United Methodist News Service Photo by Heather Hahn
More than 225 United Methodist clergy and laity as of March 21 have signed an open letter announcing their support for proposals to merge nine general agencies, nurture young leaders and empower bishops.
“We do not believe organizational change alone can ignite a renewed United Methodism,” says the letter addressed to the 988 General Conference delegates. “But we do think this kind of change can focus our national leadership, both our agencies and the Council of Bishops, on the task of revitalizing the 85 percent of our churches that were found to be less than highly vital in the Call to Action studies.”
The 2012 General Conference, the global denomination’s top legislative assembly, will take up the proposals when it meets April 24-May 4 in Tampa, Fla.
The Rev. Adam Hamilton, senior pastor of the United Methodist Church of the Resurrection in Leawood, Kan., wrote the letter posted on March 20 after discussions with other pastors of the 100 largest United Methodist congregations in the United States. Pastors of 84 of the largest churches have signed the letter, Hamilton said. The Church of the Resurrection, with more than 8,000 in weekly attendance, is one of the denomination’s two largest U.S. congregations.
Hamilton is also one of the members of the Call to Action Interim Operations Team that devised the initial proposals to restructure the denomination’s agencies and redistribute up to $60 million in general church funds. The legislation designates the money for three efforts: providing more theological education outside the United States, developing more young church leaders and fostering more vital congregations.
“I think there will be lots of perfecting of the proposals,” Hamilton said. “What I am concerned about is that it is our nature to resist change. We resist change by calling the changes proposed too corporate or by throwing out things that create fear.”

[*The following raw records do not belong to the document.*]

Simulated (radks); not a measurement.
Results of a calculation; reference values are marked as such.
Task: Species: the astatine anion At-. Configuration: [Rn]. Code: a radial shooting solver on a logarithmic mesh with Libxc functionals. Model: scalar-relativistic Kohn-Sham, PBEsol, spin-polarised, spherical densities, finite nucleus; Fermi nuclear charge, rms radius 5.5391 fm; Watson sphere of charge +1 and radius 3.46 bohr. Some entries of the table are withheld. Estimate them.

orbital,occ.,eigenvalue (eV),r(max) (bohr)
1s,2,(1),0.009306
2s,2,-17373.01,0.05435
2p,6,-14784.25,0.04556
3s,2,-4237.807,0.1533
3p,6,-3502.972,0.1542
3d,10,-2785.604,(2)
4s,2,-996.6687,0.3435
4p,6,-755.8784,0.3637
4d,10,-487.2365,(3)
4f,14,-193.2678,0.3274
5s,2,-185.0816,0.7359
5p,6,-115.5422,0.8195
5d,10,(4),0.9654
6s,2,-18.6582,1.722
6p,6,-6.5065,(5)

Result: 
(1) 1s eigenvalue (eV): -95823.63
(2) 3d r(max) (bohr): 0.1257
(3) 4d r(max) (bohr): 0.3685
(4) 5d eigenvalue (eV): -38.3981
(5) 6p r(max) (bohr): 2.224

The Connectional Table, which coordinates the denomination’s mission, ministry and resources, refined the Interim Operations Team plan and drafted the legislation for General Conference. The open letter specifically endorses “the legislation being proposed by the Connectional Table related to the Call to Action.”
‘Gone are the days of silos’
The current structure of general church operations, with 13 separate agencies, is based on a corporate model from the 1960s and ’70s, Hamilton said.
“It’s sort of like General Motors with multiple divisions, each competing with the other divisions,” he said. The large-church pastors have said, ‘If we try to run our local church the way our denomination is run organizationally, we would get nothing done.’”
Under the Connectional Table legislation, he said, agencies would be part of one team and function more like a local church.